China on Friday kept its main benchmark lending rates unchanged at the monthly fixing.

Market watchers polled by Reuters had expected a trim as the Federal Reserve's 50 basis point rate cut had given more room for China to lower its domestic borrowing costs without prompting a sharp decline in yuan. 

The People's Bank of China (PBOC) said it would keep the one-year loan prime rate (LPR) at 3.35%, as well as the five-year LPR at 3.85%. 

The one-year LPR affects corporate and most household loans in China, while the five-year LPR acts as a benchmark for mortgage rates.

The rate cut stateside had allowed more monetary flexibility for China to focus on easing the debt burden on its consumers and businesses as it seeks to bolster investment and spending. 

China surprised the markets by shaving major short and long term lending rates in July, in a move to reflate growth in its economy, which was facing a prolonged property crisis and weakened consumer and business sentiment. 

In August, China's retail sales, industrial production and urban investment all grew slower than expected, missing expectations among economists polled by Reuters. Urban jobless rate rose to a six-month high, while year-on-year home prices fell at their fastest pace in nine years. 

The disappointing economic data underscored lackluster momentum in the economy, and renewed calls for the government to roll out more fiscal and monetary stimulus measures.

However, easing monetary policies and lower rates likely won't be enough to turn around China's economic downturn, according to experts speaking on CNBC's "Street Signs Asia" Friday morning.

"China's issue is not a supply problem, it's a demand problem," said Brendan Ahern, chief investment officer at KraneShares, stressing more fiscal support is needed to boost consumer confidence and raise real estate prices.

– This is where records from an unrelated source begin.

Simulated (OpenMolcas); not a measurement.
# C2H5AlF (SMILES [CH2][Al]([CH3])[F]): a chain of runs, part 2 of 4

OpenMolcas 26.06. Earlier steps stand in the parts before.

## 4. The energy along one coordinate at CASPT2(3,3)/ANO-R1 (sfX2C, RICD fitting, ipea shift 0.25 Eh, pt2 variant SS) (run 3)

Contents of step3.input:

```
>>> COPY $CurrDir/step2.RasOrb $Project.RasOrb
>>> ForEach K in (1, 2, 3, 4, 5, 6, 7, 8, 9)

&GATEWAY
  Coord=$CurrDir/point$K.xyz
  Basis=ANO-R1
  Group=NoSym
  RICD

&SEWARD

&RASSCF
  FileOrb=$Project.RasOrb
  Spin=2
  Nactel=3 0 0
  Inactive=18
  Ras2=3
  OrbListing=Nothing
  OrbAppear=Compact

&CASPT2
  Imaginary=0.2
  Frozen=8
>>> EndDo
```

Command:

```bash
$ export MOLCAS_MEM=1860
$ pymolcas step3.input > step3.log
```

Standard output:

"They can cut rates to zero and it's not necessarily going to speed up the recovery in what is unwinding in their housing market," Peter Boockvar, chief investment officer at Bleakley Financial Group said.

Both Ahern and Boockvar think Beijing will see a more fruitful economic rebound when housing prices stop falling.

A few big banks dialed back their forecast for China's full-year GDP growth to below the government's official target of 5%. Bank of America lowered their forecast for China's 2024 GDP growth to 4.8%, and Citigroup trimmed their projection to 4.7%.